Originally, Michael served from Sept 26, 1985 to October 26, 1989 with four years of Inactive Reserve status yet to fulfill. Michael explained, “My wife was still active duty and was deployed to Bahrain in August of 1990. She was told they would be there 30-60 days.’’ Michael was at home at George Air Base Victorville, California with their three children, ages 2-8. In January of 1991 the government sent a Western Union Telegram saying he was reactivated and needed to report to Lackland Air Force Base by the first of February. Michael served 50 days at Lackland Air Base during Desert Storm.
Michael was discharged from George Air Force Base, CA at the rank of Senior Airman, on March 26, 1991.

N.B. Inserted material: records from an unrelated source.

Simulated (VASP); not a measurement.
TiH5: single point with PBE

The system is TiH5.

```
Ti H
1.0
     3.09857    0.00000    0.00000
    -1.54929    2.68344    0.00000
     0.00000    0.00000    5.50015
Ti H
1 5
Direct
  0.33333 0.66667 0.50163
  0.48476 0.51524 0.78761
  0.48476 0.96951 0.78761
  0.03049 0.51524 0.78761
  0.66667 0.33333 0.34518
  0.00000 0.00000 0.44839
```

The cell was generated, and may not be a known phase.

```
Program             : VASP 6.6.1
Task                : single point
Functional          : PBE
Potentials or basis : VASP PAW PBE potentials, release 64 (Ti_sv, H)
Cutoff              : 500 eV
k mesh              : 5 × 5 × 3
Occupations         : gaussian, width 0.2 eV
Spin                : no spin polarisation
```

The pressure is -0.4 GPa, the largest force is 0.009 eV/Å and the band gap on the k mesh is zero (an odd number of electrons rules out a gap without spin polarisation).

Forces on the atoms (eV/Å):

Michael shared some life lessons about his time in service. “When visiting other countries, get involved as much as possible with the locals. Get to know them well. Don’t become isolated but get out and explore. Be adventurous!
Family members include his wife Paula, daughter Ashley, sons Aaron and David; grandchildren Bryce and Avyn
Awards and Distinctions:
Air Force Achievement Medal, Air Force Good Conduct Medal, Air Force Outstanding Unit Award
(DJ) M. Johnson volunteered to serve in the U.S. Army after being asked by a
Recruiter who visited with him at the gas station where he worked at the time.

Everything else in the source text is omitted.